Data-as-a-Service (DaaS) platforms handle much of the profiling, cleansing and formatting necessary to prepare data for analysis. So where does that leave data scientists? 

As more companies integrate self-service data preparation into their operations, data scientists will focus more on:

  • Developing statistical models for the layman.
  • Identifying new data sources by referencing the business's objectives.
  • Verifying that business analysts are answering questions effectively.
  • Engaging in trial-and-error statistical modeling.

What do all of these responsibilities look like in practice? 

The Statistical Modeling Consultant

Most business professionals know what sort of questions they're trying to answer. However, very few know how to leverage statistics and mathematics to figure out how they should find those answers. It's possible they may not be asking the right questions, given what they're really trying to discover. 

For example, suppose an HR manager working for an advertising agency wants to figure out why the company frequently churns design talent. What's causing these designers to leave? The manager wants to reference data from exit interviews, quarterly employee satisfaction surveys and email communications between designers and their managers. 

The HR manager uses a DaaS solution to extract, transform and normalize the data sets he wants. Once the data is ready for analysis, he's not completely sure how he should weigh one variable against another. In addition, he may not know how to validate the relationships between those different data sets before he starts crunching the numbers.

This is where the data scientist will enter the picture. She sits down with the HR manager, assesses the data sets he's using to answer his question and formulates a statistical model that defines mathematical relationships between the variables within those data sets. The model will determine how the HR manager will analyze the data. 

Data scientists will spend more time modeling and less time retrieving data. Data scientists will spend more time modeling and less time retrieving data.

Independent Statistical Research 

In the event data scientists do become consultants to both professional analysts and typical business users, it's easy imagine them conducting research on which statistical methods are most helpful to their organizations. Data scientists may take a psuedo-academic approach to this endeavor, pulling seemingly "random" data sets and testing statistical models on a regular basis. 

What will these statistical models look like? It all depends on what sort of information data scientists are trying to reveal. 

Let's revisit the example of the HR manager trying to analyze the graphics department's poor retention rate. He wanted to pull survey data, email communications and exit interview transcripts.

The data scientist may recommend extracting survey responses from both current and previous graphic designers. In addition, she may advise matching individual survey responses with relevant exit interviews. Such measures do not lead to statistical models, but they do guide data preparation.

After preparation concludes, the data scientist could develop a regression model which describes the relationship between the number of clients a designer had and stress indicators such as the number sick days taken within a two-week period. 

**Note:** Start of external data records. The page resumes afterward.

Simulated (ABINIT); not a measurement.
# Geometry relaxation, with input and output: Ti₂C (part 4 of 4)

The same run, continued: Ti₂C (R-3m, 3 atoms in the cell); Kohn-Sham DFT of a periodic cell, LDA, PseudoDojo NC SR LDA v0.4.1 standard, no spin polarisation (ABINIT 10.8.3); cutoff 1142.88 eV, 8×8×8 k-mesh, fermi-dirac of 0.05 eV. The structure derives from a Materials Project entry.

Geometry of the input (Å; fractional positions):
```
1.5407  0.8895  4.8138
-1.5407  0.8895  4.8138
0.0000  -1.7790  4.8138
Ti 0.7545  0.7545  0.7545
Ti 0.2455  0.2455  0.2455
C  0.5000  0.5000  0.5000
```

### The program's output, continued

Overall, data scientists will focus more on honing their mathematical capabilities than managing data analysis projects. In the example above, the data scientist not only acts as a consultant but also assumes the role of the teacher. All of the mathematical knowledge she utilizes to create statistical models will be passed on to analysts during the consultation process. 

Data scientists will position themselves as consultants for analysts. Data scientists will position themselves as consultants for analysts.

Communicating with DaaS Platforms 

A select few Data-as-a-Service platforms utilize machine learning to combine data sets based on associated characteristics. For example, if one data set lists a warehouse's daily power consumption rate and another data set details that facility's HVAC runtime, an ML program would recognize the relationship between the two data sets: HVAC runtime affects how much power the warehouse consumes. 

However, there may be cases when two data sets are related, but it's not obvious to an ML program.

For instance, an auto manufacturer may want to know whether it produces more spare parts than it needs. An analyst within the company could pull two data sets: one that describes factory production and another that details parts sales. A data scientist could recognize connection and communicate it to the platform.

Here's the exciting thing: Data scientists may be prompted to justify their reasoning to the ML programs so that the latter can learn how to draw conclusions in a similar fashion, and therefore identify relationships between seemingly unrelated datasets. This is an example of how data scientists could be the mediator between business analysts and artificially intelligent applications.